Tim Tryzbiak, VP of Operations at Channel Intelligence tells us about leveraging Amazon Mechanical Turk in their workflow. Channel Intelligence helps manufacturers, retailers, and affiliates improve and understand their data in order to sell more products. They help shoppers find and buy the products they are looking for, both online and in local stores. They also provide data intelligence that helps identify the latest trends about consumer buying habits.
Why did you choose Mechanical Turk?
We were introduced to Mechanical Turk by one of our developers. About seven months ago, he pulled a bunch of us together and said, “Hey, I found this new tool and I think it can really improve what we’re doing…” Certainly this piqued our interest and we decided to take a closer look. One of the things that we’re constantly doing is looking at different ways to make our work more efficient. We’ve always tried to think outside of the box and leverage different ideas and technology. I think the tag-line you guys have, “artificial artificial intelligence”, really grabbed our attention. When we started looking into Turk, we really started to see the benefits. We thought, “Here’s a way we can be more efficient in our operational tasks while still maintaining quality.” From there, we decided to try our first HIT and see what kind of results we’d get.
What was your first HIT?
The first HIT that we decided to try was part of our data optimization process. One of our first steps in the optimization of data is categorization. In our world, we deal with about 100 million products every day and we probably have a product churn of about 50,000 to 100,000 a day. The first thing we do is we take these products and categorize them. This helps us put them in context so we can do data cleansing and mining. Our categorization process is mostly automated and it gets about 80 percent of the items in the right place, right away. The other 20 percent doesn’t get caught because the data tends to be poor or the scripts simply don’t exist yet. This means we need manual intervention to try to figure out what these products are.
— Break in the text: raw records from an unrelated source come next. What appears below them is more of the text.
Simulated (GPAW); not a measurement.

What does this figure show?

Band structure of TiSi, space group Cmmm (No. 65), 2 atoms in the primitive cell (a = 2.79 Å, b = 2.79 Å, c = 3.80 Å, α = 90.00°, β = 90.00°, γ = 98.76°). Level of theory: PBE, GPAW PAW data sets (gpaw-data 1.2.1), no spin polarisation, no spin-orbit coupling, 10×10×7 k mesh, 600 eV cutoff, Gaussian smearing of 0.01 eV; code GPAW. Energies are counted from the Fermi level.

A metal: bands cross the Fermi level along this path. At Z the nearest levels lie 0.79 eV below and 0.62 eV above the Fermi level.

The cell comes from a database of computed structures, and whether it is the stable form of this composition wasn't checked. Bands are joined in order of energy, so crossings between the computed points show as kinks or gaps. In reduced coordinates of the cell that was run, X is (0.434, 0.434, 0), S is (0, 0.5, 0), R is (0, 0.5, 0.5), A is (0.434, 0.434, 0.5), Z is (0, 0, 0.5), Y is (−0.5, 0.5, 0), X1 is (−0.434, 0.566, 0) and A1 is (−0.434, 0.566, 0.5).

The challenge for us is that when you don’t know what a product is, you don’t know if it’s the most important product in the world or the least. If you can categorize the product, you’ve at least got a hint to the answer. So, when we heard about Turk, we thought it might be able to help us with this problem. What we essentially did was take 73,000 items that we couldn’t categorize automatically and we put them out to the Turkers and asked them to categorize the products for us. Quite frankly, we were pretty surprised with the results. We weren’t quite sure what to expect. Here, you’ve got thousands of people around the world that are looking at the data and giving advice. We just weren’t sure what we were going to get. What we found was that the workers actually did a really good job. We estimated that it would have taken us 600 man hours to categorize the 73,000 products correctly. The Turkers ended up doing it in four days. It was nonstop. We kept logging in to see if the work was being done and the HITs kept getting worked. Needless to say, it was a pretty exciting moment for us.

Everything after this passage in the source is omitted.